Closed mcrawforddt closed 9 months ago

mcrawforddt commented 9 months ago

Use C99 when compiling.

reedjc commented 9 months ago

We need to support clang and other compilers. We also need to support overriding CC.

mcrawforddt commented 9 months ago

CC can be overridden here, but since you mentioned another autoconf directive in slack I'll try including that one instead.

edmonds commented 9 months ago

Personally I'd just update to autoconf 2.70 and keep using AC_PROG_CC.

edmonds commented 9 months ago

@mcrawforddt You don't need to tamper with CFLAGS at all. All you need to do is use a new enough autoconf and call the AC_PROG_CC macro.

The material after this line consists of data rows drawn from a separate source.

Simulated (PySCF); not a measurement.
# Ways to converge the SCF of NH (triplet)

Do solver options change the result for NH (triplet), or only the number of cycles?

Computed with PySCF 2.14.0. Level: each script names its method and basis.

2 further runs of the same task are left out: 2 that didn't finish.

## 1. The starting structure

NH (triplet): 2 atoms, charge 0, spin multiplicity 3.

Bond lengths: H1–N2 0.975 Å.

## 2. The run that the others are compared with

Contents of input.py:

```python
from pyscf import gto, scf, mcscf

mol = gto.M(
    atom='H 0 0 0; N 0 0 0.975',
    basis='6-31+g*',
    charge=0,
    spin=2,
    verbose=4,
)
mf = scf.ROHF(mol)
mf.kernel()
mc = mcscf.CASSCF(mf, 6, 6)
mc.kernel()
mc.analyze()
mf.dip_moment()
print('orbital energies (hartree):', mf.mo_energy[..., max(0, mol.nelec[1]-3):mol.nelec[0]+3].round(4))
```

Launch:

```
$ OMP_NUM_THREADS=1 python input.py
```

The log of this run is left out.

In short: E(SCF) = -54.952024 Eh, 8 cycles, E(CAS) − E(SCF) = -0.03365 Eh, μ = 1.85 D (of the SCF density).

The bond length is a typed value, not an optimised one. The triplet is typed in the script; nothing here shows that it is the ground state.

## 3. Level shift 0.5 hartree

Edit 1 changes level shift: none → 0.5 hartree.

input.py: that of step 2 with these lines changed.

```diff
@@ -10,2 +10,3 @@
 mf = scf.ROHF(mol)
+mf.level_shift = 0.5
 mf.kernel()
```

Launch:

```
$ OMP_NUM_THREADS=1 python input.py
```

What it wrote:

https://www.gnu.org/software/autoconf/manual/autoconf-2.71/html_node/C-Compiler.html#index-AC_005fPROG_005fCC-1

If necessary, options are added to CC to enable support for ISO Standard C features with extensions, preferring the newest edition of the C standard that is supported. Currently the newest edition Autoconf knows how to detect support for is ISO C 2011. After calling this macro you can check whether the C compiler has been set to accept standard C by inspecting the shell variable ac_prog_cc_stdc. Its value will be ‘c11’, ‘c99’, or ‘c89’, respectively, if the C compiler has been set to use the 2011, 1999, or 1990 edition of the C standard, and ‘no’ if the compiler does not support compiling standard C at all.

mcrawforddt commented 9 months ago

I think the problem we're hitting is that autoconf on centos7 is not new enough. I tried using that macro, and it didn't build correctly there. The current version builds on all supported targets, including centos7 and rocky9.

edmonds commented 9 months ago

I think the problem we're hitting is that autoconf on centos7 is not new enough. I tried using that macro, and it didn't build correctly there. The current version builds on all supported targets, including centos7 and rocky9.

The autoconf version only really matters on the development environment where the tarballs are produced (where you run make dist), and that can be as up-to-date as necessary. Then the release tarballs can be used to build on the older "EL" platforms and you get the benefits of the up-to-date autoconf macros. The whole point of autoconf is that it produces an independent, redistributable configure script that embeds the current versions of the macros.

If you're trying to run autoreconf on every end user platform that you're trying to support, that's not the way autoconf is supposed to be used and it will be frustrating because the older "EL" platforms ship with old versions of autoconf, like CentOS 7 apparently shipped with autoconf 2.69 which is more than a decade old at this point.

mcrawforddt commented 9 months ago

We'll examine alternatives for updating the build process. Right now, everything that isn't an extremely out of date version works, so we'll carry a patch for the short window of support for centos7 while we look at cross-platform improvements.